I suppose you could say that I was especially fortunate when it came to my childhood education. I attended the Scotia-Glenville School District from elementary through high school and with the exception of a traumatic experience with a math teacher in middle school, all of my teachers were phenomenal, however, there is one who stood out above the rest.

For all of my life, I've had an insatiable thirst for reading and once I learned how to write and discovered that I had a gift for putting thought to paper, there was no turning back. My passion for writing was fueled by my mom who encouraged me to submit my work to various publications and academic literary contests. Sometimes I was recognized and other times I wasn't, but when I wasn't published or recognized, I never felt discouragement. Instead, a fire was burned inside of me to do even better on my next piece.

When I was in elementary school, one of my English teachers felt that I wasn’t being challenged enough and introduced me to the author Cynthia Voigt. I have never been as immersed in a series of books as I was in the Tillerman Cycle. I read and re-read each of the seven novels in the series and was gripped with so many emotions. Emotions that I’d never felt before and emotions that frantically made me want to take pen to paper and let all of the feelings inside of me spill out. It was that year that I began to keep a journal, something that I continued to do until just a few years ago when the demands of a full-time job and motherhood sucked all of my free time dry.

I decided near the end of my sophomore year of high school that I would double up on my junior and senior classes while also attending Schenectady Community College in the evening and by doing that, I would be able to graduate high school a year early and step into an adulthood with a year of college already under my belt.

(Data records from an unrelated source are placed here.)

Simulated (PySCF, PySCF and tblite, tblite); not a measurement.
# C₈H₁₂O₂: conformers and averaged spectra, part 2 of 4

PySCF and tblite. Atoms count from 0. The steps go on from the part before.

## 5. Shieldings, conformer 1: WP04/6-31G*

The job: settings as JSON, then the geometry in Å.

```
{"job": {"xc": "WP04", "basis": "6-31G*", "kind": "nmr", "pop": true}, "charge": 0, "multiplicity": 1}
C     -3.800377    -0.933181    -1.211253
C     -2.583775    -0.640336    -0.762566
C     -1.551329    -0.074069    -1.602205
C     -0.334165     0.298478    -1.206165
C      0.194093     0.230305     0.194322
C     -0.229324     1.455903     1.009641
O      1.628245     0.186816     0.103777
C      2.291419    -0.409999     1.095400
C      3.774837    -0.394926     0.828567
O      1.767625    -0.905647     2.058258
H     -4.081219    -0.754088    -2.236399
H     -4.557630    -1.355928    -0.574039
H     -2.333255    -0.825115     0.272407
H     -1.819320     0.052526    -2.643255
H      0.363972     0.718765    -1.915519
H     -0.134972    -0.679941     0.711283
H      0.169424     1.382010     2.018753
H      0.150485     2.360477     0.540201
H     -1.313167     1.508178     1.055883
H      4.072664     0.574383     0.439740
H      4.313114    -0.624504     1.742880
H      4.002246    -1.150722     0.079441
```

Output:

While all of my teachers recognized my aptitude for reading and writing, none of them had quite the impact on my life as my high school English teacher, Mrs. Cassady. Mrs. Cassady made me feel smart and talented and whenever I’d write a paper for her class, the words inside my head had a magical way of translating onto paper. Mrs. Cassady’s respect and belief in me, in my work, and in my creative process gave me such confidence. She had high standards and expected her students to meet them and boy, did I want to. I admired Mrs. Cassady and didn’t want to let her down and so I poured every ounce of my being into the assignments for her class. I soaked in every single thing that she taught and vowed that I would do whatever it took to make her proud not just in her classroom, but also in life.

One day, about ten years after I graduated from high school, I got a call from my mom telling me that a thick package had arrived at her house and that it was from Mrs. Cassady. I’d stayed in touch with her through the years, exchanging emails and Christmas cards and such, but I couldn’t figure out what it was she would have sent to me.

As I tore into the package the world around me suddenly slowed down. I could hear my mom asking what was in it and although she was standing next to me, the sound of her voice seemed so far away. As I began to read the enclosed letter, tears spill down my cheeks. Mrs. Cassady wrote that she was so proud of me and that she knew, even when I was just a kid, that one-day expression through spoken word and writing would be integral to my livelihood and that I would find a way to use both to make a difference in the world around me. I genuinely admired Mrs. Cassady and always hoped that I would be one of the students she thought back on with pride and there it was in writing, in the very letter that I was holding in my hands. Mrs. Cassday was proud of me and she was encouraging me to continue to write because she knew that it was and always would be one of the greatest passions of my life.

In addition to the letter were several papers that I’d written as a student in Mrs. Cassady’s English class. She’d held onto her favorite pieces but felt the time had come to return them to me so that I could look back on them and see just how much I’d grown as a writer and also to remind me that writing is a constant process of growing and learning.

This June marks 20 years since I last sat in Mrs. Cassady’s classroom, but my feelings for her haven’t changed. As a matter of fact, they’ve grown stronger. As an adult who uses spoken word and writing every single day in my career as a radio personality and a digital content contributor, I have used every single thing she taught me to expand on my passion and to further my career. Had Mrs. Cassady not pushed me, had she not demanded I put my all into my assignments, had she not tucked me under her wing, I don’t know that I would be where I am today.

Thank you, Mrs. Cassady. Thank you for being genuine. Thank you for being passionate. Thank you for inspiring me. Thank you for believing in me and believing that I could and would change the world with my gift. Thank you for being you. Thank you for making a difference in my life.